In recognition of the significant proof problems facing the proponent of the exception, the Colorado courts require only that there be a showing of some foundation in fact for the alleged wrongful conduct in order to place the communication before a grand jury, A v. District Court, 191 Colo. 10, 550 P.2d 315 (1976), cert. denied, 429 U.S. 1040, 50 L. Ed. 2d 751, 97 S. Ct. 737 (1977), or to render the communication discoverable by an opposing party in a civil suit. Caldwell v. District Court, 644 P.2d 26, 31 A.L.R. 4th 446 (Colo. 1982).[2] Further, in Colorado, a judge may order a document produced for an in camera inspection to determine whether the privilege applies whenever the privilege is contested. A v. District Court, 550 P.2d at 326; accord, Caldwell v. District Court, 644 P.2d at 33.

We decline to follow the Colorado rule because we believe it affords too little protection to the attorney/client relationship. We hold that an in camera review is not warranted whenever a bare allegation of fraud is asserted. Instead an in camera inspection of the communication itself is warranted upon a showing of a factual basis adequate to support a good faith belief by a reasonable person that *312 wrongful conduct sufficient to invoke the crime or fraud exception to the privilege has occurred. This is the intermediate burden of proof adopted as the threshold of full disclosure by the Colorado court. We believe this evidentiary threshold is more appropriate to determine whether an in camera review is warranted.[3]

Applying this analysis to the case sub judice, we now can determine whether the defendants have satisfied the burden for an in camera review. We believe they have presented a factual basis adequate to support a good faith belief that wrongful conduct occurred.

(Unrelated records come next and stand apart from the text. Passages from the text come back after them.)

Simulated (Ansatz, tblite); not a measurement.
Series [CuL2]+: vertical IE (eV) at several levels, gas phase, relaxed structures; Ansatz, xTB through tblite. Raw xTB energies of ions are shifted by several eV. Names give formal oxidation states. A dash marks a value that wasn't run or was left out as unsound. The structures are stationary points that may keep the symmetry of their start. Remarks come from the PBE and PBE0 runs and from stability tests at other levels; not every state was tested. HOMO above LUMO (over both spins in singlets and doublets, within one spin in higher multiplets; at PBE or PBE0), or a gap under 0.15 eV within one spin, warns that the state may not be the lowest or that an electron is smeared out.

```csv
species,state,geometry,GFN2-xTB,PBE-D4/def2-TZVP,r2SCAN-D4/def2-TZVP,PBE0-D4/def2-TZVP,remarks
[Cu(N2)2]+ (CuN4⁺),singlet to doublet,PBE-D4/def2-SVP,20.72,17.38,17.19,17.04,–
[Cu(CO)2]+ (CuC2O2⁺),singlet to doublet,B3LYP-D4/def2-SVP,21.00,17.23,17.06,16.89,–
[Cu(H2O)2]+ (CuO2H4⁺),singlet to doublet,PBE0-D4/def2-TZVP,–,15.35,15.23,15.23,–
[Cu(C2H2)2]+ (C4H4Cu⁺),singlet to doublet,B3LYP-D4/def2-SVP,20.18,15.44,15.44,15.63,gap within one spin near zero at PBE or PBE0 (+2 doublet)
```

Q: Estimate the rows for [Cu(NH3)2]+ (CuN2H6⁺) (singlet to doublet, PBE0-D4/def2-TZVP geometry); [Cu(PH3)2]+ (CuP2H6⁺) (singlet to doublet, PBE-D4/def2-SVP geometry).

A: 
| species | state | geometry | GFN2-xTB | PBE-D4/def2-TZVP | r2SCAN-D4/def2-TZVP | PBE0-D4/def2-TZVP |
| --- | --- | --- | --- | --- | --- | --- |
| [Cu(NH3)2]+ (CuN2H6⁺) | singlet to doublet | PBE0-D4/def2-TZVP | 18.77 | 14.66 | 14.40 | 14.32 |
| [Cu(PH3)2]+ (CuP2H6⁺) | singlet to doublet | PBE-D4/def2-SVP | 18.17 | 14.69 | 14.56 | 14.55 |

The evidence shows that the plaintiff consulted her first attorney on March 20. Several instances of alleged sexual harassment indeed occurred immediately after that meeting. However, this alone would be insufficient to strip the privilege even so far as to require an in camera examination. That those instances were welcomed or provoked by plaintiff can be shown by the defendants by other means less intrusive upon the privilege. Moreover, they are free to argue to the jury the inference that the plaintiff was attempting to fabricate this claim, without viewing the substance of the attorney/client communication. The date on which the plaintiff saw her attorney is not privileged in any case.

In addition, it is clear that the plaintiff took steps to impute to the company the harassment by her fellow employee only after March 20. However, this again is *313 insufficient to eliminate the privilege. That she learned from her first attorney that she had a right to complain to the company, and to expect corrective action, does not support a good faith belief that any fabrication was contemplated.[4]

We are convinced, however, that the defendants' burden has been met by their showing that after plaintiff visited her first attorney, she set out to unduly influence a fellow worker to substantiate her claim.

One of the plaintiff's witnesses, Debbie Avery, was a fellow secretary who worked closely with the plaintiff. Soon after the plaintiff's initial meeting with her first attorney, that attorney met again with Whetstone and Avery. That meeting was also recorded; however, no statements of the plaintiff were recorded at that time. The recorder was operated only when the witness Avery was speaking. Avery admitted at trial that at that meeting the plaintiff would relate an incident of harassment. Then with the recorder turned on, Avery was asked to relate the same story. Avery admitted being influenced at that time by the plaintiff's version of the events.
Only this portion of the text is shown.